The White Book by Han Kang: A review


I am a big fan of Han Kang's previous book, The Vegetarian, and so I was eager to read this new book.

The White Book is quite a different kind of literature. It is quieter, more introspective and philosophical. At the same time, it is full to overflowing with human emotion.

On one level, it is a memoir of the writer's elder sister who was born two months premature and died after only a couple of hours outside the womb. There is a devastating portrayal of the 22-year-old mother, alone and going into labor unexpectedly with no one around to help her. She does her best for her child but ultimately she cannot save her. This is the family tragedy that haunts the writer and her family throughout her life.

That first baby, as well as the writer herself, were born in Korea, but, as we meet her, she has moved to a European city which is not immediately identified but eventually we recognize as Warsaw. It is a city that still bears the scars of World War II even as the writer bears the scars of her family tragedy. Walking through the city brings the memory of that lost sister to mind, and the writer meditates upon her memories and her emotions. 

The anchor of the novel is the color - or non-color - white. The writer makes a list of white things and then writes of those things in short, sometimes fragmented, entries. She writes:
In the spring, when I decided to write about white things, the first thing I did was make a list:
Swaddling bands 
Newborn gown 
Salt 
Snow
Ice
Moon
Rice
Waves
Yulan 
White Bird
“Laughing whitely”
Blank paper
White Dog
White Hair
Shroud
With each item I wrote down, a ripple of agitation ran through me. I felt that yes, I needed to write this book and the process of writing it would be transformative, would itself transform into something like white ointment applied to a swelling, like gauze laid over a wound. Something I needed. 
White seems to serve as a mnemonic for the writer as a snatch of music or a poem might for someone else. 

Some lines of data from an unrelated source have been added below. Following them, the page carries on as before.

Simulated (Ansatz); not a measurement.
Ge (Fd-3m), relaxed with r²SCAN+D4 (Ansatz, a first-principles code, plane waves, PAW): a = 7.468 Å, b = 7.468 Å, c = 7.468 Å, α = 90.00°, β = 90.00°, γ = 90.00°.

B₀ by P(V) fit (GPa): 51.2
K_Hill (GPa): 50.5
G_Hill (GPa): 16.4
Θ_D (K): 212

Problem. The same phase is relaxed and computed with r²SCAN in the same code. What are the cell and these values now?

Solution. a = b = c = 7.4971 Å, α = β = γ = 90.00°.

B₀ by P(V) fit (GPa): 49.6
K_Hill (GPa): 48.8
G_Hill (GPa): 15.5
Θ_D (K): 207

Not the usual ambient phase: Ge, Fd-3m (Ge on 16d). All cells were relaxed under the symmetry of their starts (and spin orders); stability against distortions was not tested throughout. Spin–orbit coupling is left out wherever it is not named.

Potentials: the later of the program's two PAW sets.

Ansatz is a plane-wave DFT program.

The novel shifts fluidly between first and third person, between the narrator and her sister, the living and the dead. It provides a model of empathy that one develops by seeing things through the eyes of another, by imagining oneself experiencing things which another has experienced.

I find it virtually impossible to describe this book. It's different from anything I have read before and has an experimental feel about it. In its brief flashes and fragments, it reads more like poetry than fiction. The writing is brilliant and utterly lyrical. Part of the credit for that must be given to the translator, Deborah Smith, who also translated Han's earlier novels. Reading a work in translation must always give one a bit of pause. Has the translator given an accurate rendering of the author's writing? I am no judge of that since I am unable to read Korean, but the language of the books that I have read that have been translated by her has been a joy to read.